1

This is the first time I have a R question that I couldn't find on Stack Overflow already - forgive me if the reason why I didn't find anything is a specific term for the type of thing I'm looking for that I'm not aware of (is there?).

I'd like to display data as a cumulative frequency. Since my focus is more on the edges of the Distribution, it is helpful to scale the y-axis to a normal distribution. The result should look something like this: enter image description here

I've read about quantile-quantile plots, but honestly I can't figure out how to apply them if I want to preserve the X-axis.
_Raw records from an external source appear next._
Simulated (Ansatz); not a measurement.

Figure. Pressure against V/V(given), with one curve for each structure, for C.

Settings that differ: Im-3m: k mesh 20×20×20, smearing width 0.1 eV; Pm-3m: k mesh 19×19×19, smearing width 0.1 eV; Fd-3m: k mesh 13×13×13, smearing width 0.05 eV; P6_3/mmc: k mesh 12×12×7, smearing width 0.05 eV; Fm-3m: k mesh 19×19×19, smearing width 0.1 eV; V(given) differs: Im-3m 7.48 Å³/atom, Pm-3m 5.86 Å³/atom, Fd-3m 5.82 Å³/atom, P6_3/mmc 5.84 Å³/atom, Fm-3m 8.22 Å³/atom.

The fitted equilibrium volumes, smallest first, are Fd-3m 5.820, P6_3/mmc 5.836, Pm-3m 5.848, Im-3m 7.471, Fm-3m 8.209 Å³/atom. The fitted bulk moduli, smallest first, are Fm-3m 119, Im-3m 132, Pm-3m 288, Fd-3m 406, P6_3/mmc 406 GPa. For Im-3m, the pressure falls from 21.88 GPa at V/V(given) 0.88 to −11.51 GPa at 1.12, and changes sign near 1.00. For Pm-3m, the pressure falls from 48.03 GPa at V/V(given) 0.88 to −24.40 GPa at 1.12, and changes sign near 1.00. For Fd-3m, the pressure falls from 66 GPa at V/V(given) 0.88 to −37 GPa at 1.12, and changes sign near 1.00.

I tried both base graphics and ggplot2, but can't figure it out. My current solution is therefore, for example

plot(ecdf(trees$Volume))

or

ggplot(data=trees, aes(Volume)) + stat_ecdf()
ursusminimus
  • 148
  • 1
  • 10
  • Perhaps you are looking for something like this: `plot(trees$Volume, cumsum(dnorm(trees$Volume, mean = mean(trees$Volume), sd = sd(trees$Volume))))`? – Gopala Apr 12 '16 at 12:52
  • Hmm, no, the solution doesn't work - the shape of the curve is approximately ok, but at the same time the y axis is still linear and the order of the values seems incorrect. Strange. – ursusminimus Apr 12 '16 at 14:09

2 Answers2

2

I think you are looking for the scales package and the probability_trans() function:

Without transforming the y scales:

require(ggplot2)

ggplot(data = trees,
       aes(Volume)) + 
    stat_ecdf()

enter image description here

With transformation of y axis:

ggplot(data = trees,
       aes(Volume)) + 
    stat_ecdf() + 
    scale_y_continuous(trans = scales::probability_trans("norm"))

enter image description here

You can read more about these in the documents with ?probability_trans. The probability_trans() function takes standard R probability names to scale your axis with. You can also create a new transformation with trans_new() if you need something completely custom.

niczky12
  • 4,953
  • 1
  • 24
  • 34
1

The qpplot.das function from the StatDA package by Peter Filzmoser might be a "base R" way for you.

library(StatDA) 
qpplot.das(trees$Volume, qdist = qnorm, xlab = "Volume", line = FALSE) 

output

The StatDA package was used for all calculations and graphics for the book Statistical Data Analysis Explained by Reimann, Filzmoser, Garret and Dutter. All R scripts are online, also examples for the QP plots.